This is where you learn about what a "weird" parent I am.
In our family we have a rule about sports. After every practice or game, our children shake their coaches' hands and thank them.
Our school has a culture built around handshaking and I love it. Every morning their teachers meet the kids at the doors to their classrooms, shake their hands and exchange a few words of greeting.
At the end of every violin practice or lesson my kids take a bow and say, "Thank you for teaching me," in both English and Japanese. It is a common practice among Suzuki trained kids and my kids have been doing it for years.
(I then answer them, "Thank you for working so hard," because it is the work that matters, not the talent or outcome. I don't say it in Japanese though.)
Why shouldn't the same courtesy reign in the world of sports?
After all, many, if not most of these coaches volunteer their time.
So, my son, the king of the handshake (you should have seen the General's face at my husband's promotion when my son introduced himself and stuck out his hand for a handshake) wholeheartedly believes in our sports rule.
In the locker room after every hockey game or practice, he goes up to his coach and shakes his hand, without any prompting from me.
His coach is used to it now, but was obviously confused the first couple of times. My son usually says, "Thanks for a great game," or something similar. And the coach always has trouble coming up with a reply.

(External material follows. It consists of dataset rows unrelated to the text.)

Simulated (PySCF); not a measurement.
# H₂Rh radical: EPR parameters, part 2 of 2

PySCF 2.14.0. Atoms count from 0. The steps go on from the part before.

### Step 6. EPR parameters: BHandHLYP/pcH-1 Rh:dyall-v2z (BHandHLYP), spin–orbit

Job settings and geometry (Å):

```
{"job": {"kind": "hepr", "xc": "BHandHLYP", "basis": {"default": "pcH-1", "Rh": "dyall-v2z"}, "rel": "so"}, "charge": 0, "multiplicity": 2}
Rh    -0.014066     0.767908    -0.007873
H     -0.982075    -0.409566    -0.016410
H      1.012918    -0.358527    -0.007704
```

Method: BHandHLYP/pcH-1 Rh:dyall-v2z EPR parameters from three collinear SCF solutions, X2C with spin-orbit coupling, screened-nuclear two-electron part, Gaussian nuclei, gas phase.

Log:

I think that the other kids on his team think he is a freak. First he's got the weird teeth and braces thing going on right now. Then, he's not very good at hockey. And now he's shaking hands! They look at him weird.
But I'm okay with it. It might make him stick out. But I'd rather he stick our for good manners then anything else.
It's all about values, people.
So, last Monday my son had his very first rehearsal with the orchestra he auditioned for. He had been looking forward to it for months.
At the end of rehearsal, I was distracted by my daughter for a second as she headed to her own rehearsal. When I looked up to find the boy, he was up by the podium shaking the conductor's hand.
She laughed a bit so when my son made his way back to me, I asked what he had said.
"I said, 'Thank you for a good practice. I hope to see you in the future.'"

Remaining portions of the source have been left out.